Please find below our Market Update for the week ending 14th September 2018.
A brief insight into the latest market dynamics and details of any changes occurring within our model portfolios.
Market data
Most markets have trended down slightly over the last week and this is largely due to the continuation of the issues that remain on the World’s agenda, namely trade disputes for the US and its partners, the ending of Quantitative easing which 7IM comment on below, and of course, Brexit. These are all huge structural challenges which would inevitably take time to resolve and as ever the markets dislike uncertainty. It is easy for us all to get caught up in the politics of these scenarios but as Warren Buffett famously said “ in the short term, markets are a weighing machine but in the long term, a counting machine’. What he was saying was that fads come and go but that a great company rarely becomes a bad company and value will be rewarded. In some ways, this is why the US market has been fairly relaxed over talks of Impeachment because companies and the wider economy are performing so strongly irrespective of political actions.

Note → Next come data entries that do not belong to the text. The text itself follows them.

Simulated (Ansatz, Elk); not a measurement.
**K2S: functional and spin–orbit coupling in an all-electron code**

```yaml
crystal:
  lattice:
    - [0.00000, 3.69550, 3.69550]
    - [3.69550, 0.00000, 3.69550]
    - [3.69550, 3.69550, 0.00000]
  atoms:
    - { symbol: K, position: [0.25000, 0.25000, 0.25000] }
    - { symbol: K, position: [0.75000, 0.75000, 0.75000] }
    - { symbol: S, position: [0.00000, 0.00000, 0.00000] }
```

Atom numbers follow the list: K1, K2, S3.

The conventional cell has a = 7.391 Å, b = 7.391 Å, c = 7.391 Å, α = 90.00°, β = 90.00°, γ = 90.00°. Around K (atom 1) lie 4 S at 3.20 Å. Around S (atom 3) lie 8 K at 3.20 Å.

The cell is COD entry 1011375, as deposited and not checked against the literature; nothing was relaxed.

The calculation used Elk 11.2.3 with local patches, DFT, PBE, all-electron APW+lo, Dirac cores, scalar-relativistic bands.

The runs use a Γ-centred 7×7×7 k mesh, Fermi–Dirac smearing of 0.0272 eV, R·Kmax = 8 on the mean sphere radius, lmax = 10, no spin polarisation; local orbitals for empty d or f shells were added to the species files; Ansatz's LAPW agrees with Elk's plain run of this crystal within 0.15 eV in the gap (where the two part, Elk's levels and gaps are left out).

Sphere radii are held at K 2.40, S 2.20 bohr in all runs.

The positive resolution of some of the above issues will be helpful to increase confidence in markets. The US and China, though no date is set, will restart trade talks soon. At home, the EU have indicated a desire to get on with things and a Brexit deal is probably a little closer. Sterling reacted positively which is a good start.
The US continues to do well and as stated previously, we like this market and believe it still offers value in the right areas of the economy, smaller companies and technology. For the reasons mentioned above, we do not see the upcoming mid-term elections disrupting the flow of broadly good news.
In the UK, we had news of slightly higher growth than expected but whilst this is good, it is still a mixed picture. John Lewis released dramatically lower profits, but Morrison’s continued a strong recovery which has seen their share price double in three years. This trend in retail and other sectors is likely to remain until we know where Brexit is heading.
There is not a lot to report about Europe. The Swedish elections are probably the major news. We will wait and see if this new direction is adopted in other parts of Europe.
Elsewhere in the world, Emerging Markets remain very dependent on the strength of the Dollar which affects their ability to service and repay debt but as we have commented a couple of times, in recent weeks, we are very close to thinking this market, on a selective basis, looks good value. Trade talks and resolution is key here, so the more positive the language in talks between China and the US, the better.
Blue Sky’s market comments in conjunction with our investment partners

We are constantly looking for new opportunities, especially those with the prospect of adding something new to our Portfolio. In this respect following a couple of months research and company analysis we are adding Winton Absolute Return Fund to our Funds (no link to Bournemouth!). We see this as a hidden gem and are convinced it will add meaningfully to what we hold at present. The title ‘absolute return’ is a broad one but put simply, it is a fund designed to act differently to the main stream and hence be profitable most of the time. Their core strategy is to look at trends and adopt a very scientific approach to what they will invest in and in our judgement, they are a better alternative than many of their competitors. Winton can invest across shares, bonds, currencies and commodities and as such should be viewed as a real diversifier for us.
Elsewhere, we are happy with the make up of our Funds and continue to hold cash for new opportunities such as this.

We have completed our detailed analysis of the investments we hold, looking ahead to Quarter 3 and feel that we are well placed at present. There has been much talk of the long ‘bull run’ in many markets and with the removal of Quantative Easing would this continue. In many parts of the world QE remains, full throttle in Japan and still ongoing in Europe. It is only in the US that QE has stopped.
In the US, the concern is that interest rates are rising, but instead of seeing this as a negative, it could be deemed to be positive. Strong growth in company profits is, good news. In the UK, the Government would like to raise rates, but the fear of Brexit is likely to mean that we are left with the status quo. For these reasons as well as the lack of inflation in most of the developed economies, we see no risk of recession in the next two years and hence we remain comfortable with how our Fund is invested.